Protesters temporarily shut down the work in the Town of Minisink, located in Orange County, on Thursday.

Some blocked the advance of construction equipment as neighbors expressed their collective defiance with chants of “Who’s town? Our town!”

It was the fourth day of protests at the site of a planned natural gas compression station in a controversial section of the massive Millennium Pipeline designed to deliver fuel from upstate New York.

The company got the go-ahead on Monday from the federal Energy Regulatory Commission.

The moment ground was broken, the protests began.

“They basically come in, purchased the land and kinda said ‘Sorry, it’s a federal project, there’s nothing you can say or do about it,’” Leanne Braun told CBS 2′s Lou Young.

The section of the pipeline generating the protests was approved by a split 3-2 vote, so it will get an automatic rehearing.

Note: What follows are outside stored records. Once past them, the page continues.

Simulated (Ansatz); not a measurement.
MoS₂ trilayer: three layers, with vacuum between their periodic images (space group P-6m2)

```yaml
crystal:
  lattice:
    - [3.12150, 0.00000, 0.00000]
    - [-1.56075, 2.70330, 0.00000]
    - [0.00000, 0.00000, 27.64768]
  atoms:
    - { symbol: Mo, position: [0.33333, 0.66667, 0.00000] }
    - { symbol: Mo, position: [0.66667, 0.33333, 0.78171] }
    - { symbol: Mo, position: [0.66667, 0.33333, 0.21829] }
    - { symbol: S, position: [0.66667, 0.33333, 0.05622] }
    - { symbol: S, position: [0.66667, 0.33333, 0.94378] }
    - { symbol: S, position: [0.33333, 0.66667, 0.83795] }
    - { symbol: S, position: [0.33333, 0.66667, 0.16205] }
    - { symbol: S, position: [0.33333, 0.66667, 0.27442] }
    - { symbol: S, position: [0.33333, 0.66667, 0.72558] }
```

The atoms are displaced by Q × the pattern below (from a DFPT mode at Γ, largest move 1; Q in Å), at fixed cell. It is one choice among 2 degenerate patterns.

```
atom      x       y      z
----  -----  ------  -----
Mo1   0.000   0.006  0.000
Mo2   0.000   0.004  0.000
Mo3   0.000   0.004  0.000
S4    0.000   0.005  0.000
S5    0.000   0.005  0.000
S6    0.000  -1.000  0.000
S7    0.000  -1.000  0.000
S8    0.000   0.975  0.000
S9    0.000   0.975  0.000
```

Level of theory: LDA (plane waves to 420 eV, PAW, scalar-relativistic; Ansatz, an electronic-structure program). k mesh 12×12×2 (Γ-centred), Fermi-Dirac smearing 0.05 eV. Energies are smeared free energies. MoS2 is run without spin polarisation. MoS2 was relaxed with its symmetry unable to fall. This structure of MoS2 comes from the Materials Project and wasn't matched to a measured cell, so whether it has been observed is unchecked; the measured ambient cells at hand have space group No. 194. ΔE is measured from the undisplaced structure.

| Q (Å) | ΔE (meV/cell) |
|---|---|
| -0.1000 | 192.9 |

Opponents said they will file a court challenge if they don’t win that. They’re rather passionate in the opinion that work shouldn’t start until the process is complete.

“This facility could be built 18 miles away in a forest…and they choose to shove this right here down our throats,” resident Roc Solmita said.

Millenium Pipeline spokesman Stephen Sullivan said alternate sites are too environmentally sensitive for such a facility.

About the protesters, he said “it’s certainly within their right to sue if they wish to do so, but we are proceeding with construction.”

There have already been two arrests this week.

Neighbors said they’re willing to risk it for a chance to slow the work down.

“I’m not a radical. I just have my family. I have two daughters. I live around the corner from where they want to build this thing,” resident Shawn Cahill said.

“Here, we don’t even have our own fire department. We don’t even have a fire department here. The closest burn unit is in Westchester,” Asha Canalos said.

If work goes according to schedule, the gas compression plant could be sending natural gas south to Ramapo by mid-February.

The construction site was shut down for about 40 minutes on Thursday. No one was arrested.